So the current pricing free-for-all may lead you to believe that everything's a bargain, but we're here to remind you there's always an exception to the rule.
The truth is that for all the micro-attention we're focusing on bottom-feeding deals there are some cruises out there that aren't so fiscally friendly. Here are a few interesting exceptions we've found along our travels:
New cruise ships: Some of the world's most innovative cruise ships are launching in 2009 and 2010 -- Oasis of the Seas, Carnival Dream, Norwegian Epic -- and there's already plenty of hype about these ships that will be like no others. And even though many of these ships are debuting in the Caribbean, don't expect to find dirt-cheap seven-nighters here. At press time, the per-person rate for an inside cabin on Oasis of the Seas' December 26, 2009 cruise on Royal Caribbean's Web site was $3,299. The January 2, 2010 sailing was not far behind, at $2,609 per person. Of course, it is important to keep in mind that these are holiday sailings.
In general, an inside cabin on a seven-night Eastern Caribbean cruise on Oasis of the Seas will run you around $1,000 to $1,500 per person (though rates do dip as low as $750 off season, in fall 2010). Still, compare that to relatively new Liberty of the Seas, which is offering seven-night Eastern Caribbean cruises this spring for as low as $549 (and Southern Caribbean cruises on Royal Caribbean can be had for as low as $299!). And while travel agents caution that prices can and will change prior to launch, Anthony Hamawy of Cruise.com says he expects prices will go up rather than down for Oasis of the Seas.
Limited-capacity destinations: Destinations like Bermuda and Hawaii that have short seasons and only a few ships visiting aren't seeing the huge price drops that heavy-capacity areas like the Caribbean, Mediterranean and Alaska are seeing. For example, Norwegian Cruise Line is down to one ship in Hawaii -- and it's the only ship offering seven-night roundtrips from Honolulu -- so inside cabins run $899 to $1,299 per person, compared to prices as low as $429 for a seven-night cruise to the Bahamas and Florida.
Certain luxury sailings: With all of the crazy luxury promotions out there -- free shore excursions, up to $2,000 onboard credit, kids sail free, free airfare -- what isn't dropping by much is the base cruise fare. That's because "luxury lines are careful not to impact their perceived value," says Hamawy; the luxury lines simply refuse to drop prices too low. A recent SeaDream promotion touts seven-night Mediterranean cruises from $3,599 per person. That's actually not a bad price for the very inclusive, very exclusive line, but it certainly is anything but cheap.

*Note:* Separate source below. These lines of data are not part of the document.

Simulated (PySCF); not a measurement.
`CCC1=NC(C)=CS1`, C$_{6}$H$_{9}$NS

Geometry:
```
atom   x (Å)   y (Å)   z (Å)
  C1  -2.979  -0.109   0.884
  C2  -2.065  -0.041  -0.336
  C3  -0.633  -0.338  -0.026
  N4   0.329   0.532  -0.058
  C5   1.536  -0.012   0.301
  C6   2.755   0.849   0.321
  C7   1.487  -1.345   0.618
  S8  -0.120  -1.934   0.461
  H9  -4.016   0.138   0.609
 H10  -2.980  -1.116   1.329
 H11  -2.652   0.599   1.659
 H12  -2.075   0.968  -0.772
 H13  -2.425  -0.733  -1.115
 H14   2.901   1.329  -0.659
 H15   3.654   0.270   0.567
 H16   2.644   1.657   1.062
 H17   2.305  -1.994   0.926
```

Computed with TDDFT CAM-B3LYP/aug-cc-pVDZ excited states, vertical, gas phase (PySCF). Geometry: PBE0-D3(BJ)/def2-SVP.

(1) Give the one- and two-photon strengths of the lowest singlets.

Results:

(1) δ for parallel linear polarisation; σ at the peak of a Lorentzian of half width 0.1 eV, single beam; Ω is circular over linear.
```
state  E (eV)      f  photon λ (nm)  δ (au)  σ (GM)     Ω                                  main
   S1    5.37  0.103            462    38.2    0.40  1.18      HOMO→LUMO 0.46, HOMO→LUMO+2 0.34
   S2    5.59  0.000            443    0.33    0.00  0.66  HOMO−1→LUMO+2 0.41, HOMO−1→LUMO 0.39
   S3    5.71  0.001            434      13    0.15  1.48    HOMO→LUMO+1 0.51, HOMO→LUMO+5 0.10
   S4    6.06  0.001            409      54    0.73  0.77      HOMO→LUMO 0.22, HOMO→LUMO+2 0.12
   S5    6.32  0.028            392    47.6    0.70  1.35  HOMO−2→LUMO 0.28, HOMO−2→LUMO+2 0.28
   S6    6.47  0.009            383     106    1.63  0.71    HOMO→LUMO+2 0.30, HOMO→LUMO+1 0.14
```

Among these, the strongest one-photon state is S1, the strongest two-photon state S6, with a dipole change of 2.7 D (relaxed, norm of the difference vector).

Cruises departing 90-plus days out: OK, this is only half true. You can find plenty of deals for cruises this summer. However, the best and cheapest prices this year are found 30 to 90 days out because, as Bill Kraus of Cruise Club of America tells us, "More people are booking closer in, so we're seeing more last-minute deals." If you're flexible with your sail dates and itinerary choices, don't settle for an okay deal on a cruise departing in five months. Wait for a fabulous price on a cruise departing in two months.
Just plain pricey promotions: They're still out there -- those expensive cruise packages geared toward the wealthiest of travelers. Case in point, world cruises aren't getting any cheaper -- a recent Crystal promotion is offering $4,000 off world cruise cabins starting at $60,380 per person, and $10,000 off world cruise penthouse cabins starting at $115,115. Perhaps the stimulas plan will help?